In often testy exchanges with Republicans who accused him of a cover-up, Michael Morell flatly denied that he "inappropriately altered and influenced" the infamous Benghazi talking points to downplay the role of terrorism in the attacks.
But he acknowledged overruling the wishes of his boss at the time, CIA Director David H. Petraeus, by excising from the talking points information that the CIA had warned about possible al Qaeda terrorist attacks in Libya before the Benghazi tragedy unfolded on Sept. 11, 2012, killing ambassador J. Christopher Stevens and three other Americans.
"I saw the language as self-serving and defensive on the agency's part," Mr. Morell replied to skeptical lawmakers. "Here was a tragic event, and we were saying, 'We told you so.' This was wrong, in my view, and would have been seen as an attempt to make the CIA look good and shift any possible blame for failing to see the risk of an attack from the agency to the State Department."
He also said references to al Qaeda were removed from the talking points because of concern at the CIA that leaving them in the public narrative could have jeopardized classified sources.

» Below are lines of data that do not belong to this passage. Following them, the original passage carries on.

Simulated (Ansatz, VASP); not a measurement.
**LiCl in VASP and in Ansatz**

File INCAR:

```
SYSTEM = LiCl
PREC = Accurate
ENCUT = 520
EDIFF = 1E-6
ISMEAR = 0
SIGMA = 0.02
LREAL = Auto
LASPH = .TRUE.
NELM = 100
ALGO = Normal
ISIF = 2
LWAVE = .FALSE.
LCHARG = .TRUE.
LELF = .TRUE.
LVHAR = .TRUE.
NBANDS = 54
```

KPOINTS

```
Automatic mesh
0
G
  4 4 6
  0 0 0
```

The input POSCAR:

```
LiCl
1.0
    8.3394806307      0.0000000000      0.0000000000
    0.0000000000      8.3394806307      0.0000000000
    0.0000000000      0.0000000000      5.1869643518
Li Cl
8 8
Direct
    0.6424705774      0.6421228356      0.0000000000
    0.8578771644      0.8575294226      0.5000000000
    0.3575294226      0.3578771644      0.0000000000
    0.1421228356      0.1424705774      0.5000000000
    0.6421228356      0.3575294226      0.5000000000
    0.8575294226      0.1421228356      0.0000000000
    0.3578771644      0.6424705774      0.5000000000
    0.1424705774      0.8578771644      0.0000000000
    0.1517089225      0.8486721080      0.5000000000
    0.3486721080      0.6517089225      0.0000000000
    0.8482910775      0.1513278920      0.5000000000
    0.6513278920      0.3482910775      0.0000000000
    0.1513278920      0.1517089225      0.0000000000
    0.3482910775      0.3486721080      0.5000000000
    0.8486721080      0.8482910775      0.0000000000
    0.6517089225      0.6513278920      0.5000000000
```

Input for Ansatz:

"The only way we knew that anybody who was involved in that attack that night was associated with al Qaeda was from classified sources," he said. "To leave it in, the [CIA] director would have had to declassify that information."
The 33-year veteran of the CIA, who served Democratic and Republican presidents, provided the first concrete timeline of when the CIA began to understand that the original reports were wrong.
He testified that the agency first learned Sept. 14 that there appeared to be no protest on the ground from a report from its officers in Libya, and that a day later the CIA's station chief sent an email reinforcing that the attack was not preceded by a protest.
Mr. Morell said he shared that information with White House officials, including Deputy National Security Adviser Denis McDonough, during a meeting on Sept. 15, 2012, but added that he did not edit the protest information from draft talking points because CIA analysts had not definitively ruled out the protest.
"The analysts had an evidentiary basis to make the judgment that there was a protest ongoing at the time of the attack," he testified. "Altogether, there were roughly a dozen or so reports indicating that this was the case."
The next day, Sept. 16, U.N. Ambassador Susan E. Rice went on Sunday talk shows with the account that the attack was believed to have been started by protests over an American made anti-Islam video.
Mr. Morell testified that he did not know the talking points he had worked on would be used by Ms. Rice for the purpose of a public account on TV.
Nonetheless, by Sept. 18, 2012, two days after Ms. Rice's appearance, the CIA received a report from the Libyan government that security footage outside the Benghazi complex showed no protest before the attack. U.S. officials reviewed the footage over the next few days and by Sept. 22, the intelligence community revised its analysis and formally declared the attack was related to terrorism and was not proceeded by a protest over the anti-Islam video, Mr. Morell said.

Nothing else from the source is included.